Producers are seeking a £15m bailout from the government after China suspended frozen meat imports last June in response to outbreaks in pork factories around the world. The UK has come to rely on China for buying “fifth quarter” cuts such as trotters and heads, without which profitability has suffered.

But the ravaging of the Philippines’ pig herd by African swine fever has caused shortages of meat and prices to soar. Its president signed an executive order this month to reduce import barriers and open the door to increased volumes of foreign pork.

The move temporarily lowers tariffs on most pork from 30% to 5% for the first three months, and to 10% for the following nine months. The president is also reportedly looking to increase the size of its import quota to ease the tariff burden further. 

The UK shipped £2.2m of pork to the Philippines in 2020, the majority of which was offal. It is a competitive market with Spain, the US, and Canada, supplying around two thirds of the country’s pork imports, according to AHDB.

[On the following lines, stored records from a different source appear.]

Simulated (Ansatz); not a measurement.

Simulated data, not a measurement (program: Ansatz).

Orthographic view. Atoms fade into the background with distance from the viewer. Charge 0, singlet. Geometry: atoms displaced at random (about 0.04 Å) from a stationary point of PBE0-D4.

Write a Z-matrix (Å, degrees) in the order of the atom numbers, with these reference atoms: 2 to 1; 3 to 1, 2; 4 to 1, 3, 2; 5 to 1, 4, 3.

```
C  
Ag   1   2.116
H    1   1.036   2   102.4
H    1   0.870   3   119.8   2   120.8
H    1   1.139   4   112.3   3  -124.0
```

Bethan Wilkins, a senior analyst at AHDB, said the tariff reductions were “definitely a help” given the struggles in the British pork market. However, much will depend on “how we can capitalise on that given the market’s competitive nature and its price sensitive nature”.

Meanwhile, the size of the Philippines market could never fully compensate for the loss of Chinese exports, Wilkins suggested, though similar actions could also be taken by other countries affected by ASF such as Vietnam.

Lack of support

It comes as the National Pig Association has criticised some UK retailers for not offering enough support for domestic producers to find a market for their product, despite there being an abundance of supply.

According to AHDB’s March pork watch survey, some 79% of the fresh pork on display in the mults was of British origin, down from 81% in January.

Sainsbury’s, Morrisons, Waitrose, Aldi, Budgens, Co-op, Lidl and M&S all continued to stock 100% British fresh pork. However, Asda’s British pork facings fell from 55% in January to 47%, while Tesco’s proportion of fresh British pork fell from 58% to 52%. Iceland stocked just 32% British fresh pork, down from 48% in January.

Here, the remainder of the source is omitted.